Nominating your main home: If you own more than one property, you can nominate which is your main home for CGT purposes. The nomination must be made within 2 years of acquiring the second property. This can be a valuable planning tool.

Letting Relief: If you let out part or all of your main home, you can claim letting relief of up to £40,000 (the lowest of: the gain attributable to the letting period, the amount of PRR, or £40,000). Since April 2020, this only applies if you were in shared occupation with the tenant.

Calculating the Gain

The taxable gain is calculated as:

Disposal proceeds (sale price or market value) Minus acquisition cost (what you paid, or market value at acquisition if gifted) Minus enhancement expenditure (capital improvements that enhance the asset's value — not maintenance or repairs) Minus allowable incidental costs (solicitor fees, estate agent fees, stamp duty on purchase, valuation fees) Equals the gain (or loss)

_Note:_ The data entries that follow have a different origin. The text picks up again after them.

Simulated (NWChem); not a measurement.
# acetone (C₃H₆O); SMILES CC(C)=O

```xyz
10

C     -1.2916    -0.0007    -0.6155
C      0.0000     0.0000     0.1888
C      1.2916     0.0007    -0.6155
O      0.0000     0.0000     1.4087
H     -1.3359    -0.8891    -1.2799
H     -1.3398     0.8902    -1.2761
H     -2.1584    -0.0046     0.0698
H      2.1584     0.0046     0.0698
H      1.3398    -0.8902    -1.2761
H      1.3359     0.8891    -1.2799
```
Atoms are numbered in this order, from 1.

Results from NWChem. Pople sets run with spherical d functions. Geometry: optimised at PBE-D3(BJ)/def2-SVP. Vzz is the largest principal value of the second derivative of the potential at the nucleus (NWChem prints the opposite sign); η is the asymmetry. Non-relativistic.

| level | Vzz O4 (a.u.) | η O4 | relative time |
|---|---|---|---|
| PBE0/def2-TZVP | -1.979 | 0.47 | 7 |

Example — Selling a buy-to-let property:

  • Purchase price (2015): £200,000
  • Stamp duty on purchase: £1,500
  • Solicitor fees on purchase: £1,200
  • Extension (2018): £30,000
  • Sale price (2025): £320,000
  • Estate agent fee (1.5%): £4,800
  • Solicitor fees on sale: £1,500
  • Gain: £320,000 – £200,000 – £1,500 – £1,200 – £30,000 – £4,800 – £1,500 = £81,000
  • Minus annual exemption: £81,000 – £3,000 = £78,000 taxable
  • Tax at 24% (higher rate): £18,720

Bed and Breakfasting Rules

Historically, investors would sell shares to crystallise a gain (using the annual exemption) and immediately rebuy them. Anti-avoidance rules now state that if you sell and repurchase the same shares within 30 days, the original cost base carries over — the sale is matched to the repurchase.

Workarounds (legitimate):

  • Sell shares and buy a different but similar fund (e.g., sell a FTSE 100 tracker and buy a FTSE All-Share tracker)
  • Your spouse buys the shares instead (they are not the same person for this rule)
  • Buy within an ISA or pension (the 30-day rule does not apply across different tax wrappers)

60-Day Reporting for UK Residential Property

If you make a taxable gain on UK residential property (that is not covered by PRR), you must:

  1. Report the gain to HMRC within 60 days of completion
  2. Pay the estimated CGT within the same 60-day period

This is done through the Capital Gains Tax on UK Property service on GOV.UK. The gain is then included in your self-assessment return for the year, and any overpayment is refunded.

Late reporting penalties: £100 initial penalty, rising to £300 or 5% of the tax (whichever is higher) after 6 months.

Losses — How to Offset and Carry Forward

Capital losses can be set against gains in the same tax year. If losses exceed gains, the excess can be carried forward indefinitely to offset future gains.

Important rules:

  • Losses in the current year must be fully offset before using brought-forward losses
  • Brought-forward losses only need to reduce the gain to the annual exempt amount — you do not have to waste them
  • Losses must be reported to HMRC within 4 years to be carried forward (even if you have no gains to offset)
  • You cannot create artificial losses by selling to a connected person (spouse, close family, company you control)

Spouse Transfers for Tax Planning

Transfers between spouses and civil partners are made at no gain, no loss — they do not trigger CGT. This allows legitimate tax planning:

  • Use both annual exemptions: Transfer half an asset to your spouse, then both sell — doubling the tax-free amount to £6,000.
  • Utilise the lower-earning spouse's basic rate band: If one spouse is a basic rate taxpayer and the other is higher rate, transfer the asset to the basic rate taxpayer before selling (10%/18% instead of 20%/24%).
  • Offset one spouse's losses against the other's gains: Transfer the asset before sale.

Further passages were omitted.